Some comparison with the existing literature based on numerical results is discussed in this section.

A model was formulated in this similar direction by Sana and Chaudhuri [48], where demand depends on product selling price. However, they developed their model without considering sustainability or O2O retailing strategy. Moreover, they ignored the condition of defectiveness and lead time. The total system profit of Sana and Chaudhuri’s [48] model was $91.54, when the optimal selling price was $49.57 and optimum ordered quantity was 14 units. Recently, Sana [33] developed a model under the consideration of a socially responsible firm, and the system profit for non-green products was $168.05, whereas the product selling price was $63.71 per unit. However, in this current study the optimal system profit is $427.10 (Normal distributed lead time) and $359.79 (Distribution free approaches). From the optimum result in Table 2 and Table 3, it is clear that the use of the concept of sustainability and O2O retailing strategy in any supply chain system is much more beneficial. The comparison with existing literature is provided in

Table 4. Comparison with existing literature.

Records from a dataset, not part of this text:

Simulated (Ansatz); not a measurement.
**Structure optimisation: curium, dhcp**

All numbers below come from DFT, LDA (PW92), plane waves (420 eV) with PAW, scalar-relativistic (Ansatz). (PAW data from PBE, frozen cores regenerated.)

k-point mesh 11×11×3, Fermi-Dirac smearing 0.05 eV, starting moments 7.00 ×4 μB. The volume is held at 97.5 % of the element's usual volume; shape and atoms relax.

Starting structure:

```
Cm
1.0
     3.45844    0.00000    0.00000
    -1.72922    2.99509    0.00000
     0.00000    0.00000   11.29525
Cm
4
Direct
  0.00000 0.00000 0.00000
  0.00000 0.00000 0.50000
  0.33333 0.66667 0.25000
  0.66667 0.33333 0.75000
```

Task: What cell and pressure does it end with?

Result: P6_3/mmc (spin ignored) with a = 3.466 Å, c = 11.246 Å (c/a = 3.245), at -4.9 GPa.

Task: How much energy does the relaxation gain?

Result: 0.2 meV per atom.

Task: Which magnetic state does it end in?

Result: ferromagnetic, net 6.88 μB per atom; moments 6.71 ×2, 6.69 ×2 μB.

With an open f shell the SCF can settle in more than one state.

Sana and Chaudhuri’s [48]	Sana [33]	This Study
$91.54	$168.05	$427.10

and the graphical representation in Figure 6.

6. Sensitivity Analysis

The effect of critical parameters with the change in ($-50\%$, $-25\%$, $+25\%$, $+50\%$) the total profit is calculated in this section. One can conclude the following from the sensitivity results in

Table 5. Sensitivity analysis table.

Parameters	Changes	TP	Parameters	Changes	TP
	(in%)	(in%)		(in%)	(in%)
$F_a$	$-50$	$-39.02$	$P_{uv}$	$-50$	$+1.67$
	$-25$	$-19.51$		$-25$	$+0.84$
	$+25$	$+19.51$		$+25$	$-0.84$
	$+50$	$+39.02$		$+50$	$-1.67$
$h_B$	$-50$	$+3.02$	$O_{C_0}$	−50	$+4.06$
	$-25$	$+1.51$		$-25$	$+1.68$
	$+25$	$-1.51$		$+25$	$-1.31$
	$+50$	$-3.02$		$+50$	$-2.37$
$T_D$	$-50$	$+0.28$	$P_r$	$-50$	$+40.62$
	$-25$	$+0.14$		$-25$	$+13.54$
	$+25$	$-0.14$		$+25$	$-8.12$
	$+50$	$-0.28$		$+50$	$-13.54$
S	$-50$	$+4.68$	b	$-50$	$+4.13$
	$-25$	$+2.34$		$-25$	$+2.06$
	$+25$	$-2.34$		$+25$	$-2.06$
	$+50$	$-4.68$		$+50$	$-4.13$
$F_T$	$-50$	$+0.28$	$B_{ccb}$	$-50$	$+0.32$
	$-25$	$+0.14$		$-25$	$+0.16$
	$+25$	$-0.14$		$+25$	$-0.16$
	$+50$	$-0.28$		$+50$	$-0.32$

.

(i)

The price elasticity parameter for online sales is highly sensitive. A small change in the online sale elasticity parameter significantly impacts the total system profit and is proportional to system profit.

(ii)

Production rate had a significant impact on any sustainable supply chain. In this sustainable O2O supply chain model, production rate plays a vital role. Production rate and system profit are inversely proportional, i.e., reducing production increases the system’s profit.

(iii)

Holding cost for the retailer, the retailer’s initial ordering cost, and the manufacturer’s defective rate are quite sensitive. All those components are inversely proportional to the system profit. Thus, the reduction of those costs always beneficial for any industry.

(iv)

The scaling parameter, related to process quality, is slightly sensitive. Reduction in this parameter is beneficial for the industry.

(v)

Production cost for the manufacturer is slightly sensitive as usual. Reduction in production always costs beneficial for any production industry.

(vi)

Technology development cost and all other cost parameters related to supply chain are very little sense. Change from $-50\%$ to $+50\%$ in those costs, the total system profit changes below $0.5\%$.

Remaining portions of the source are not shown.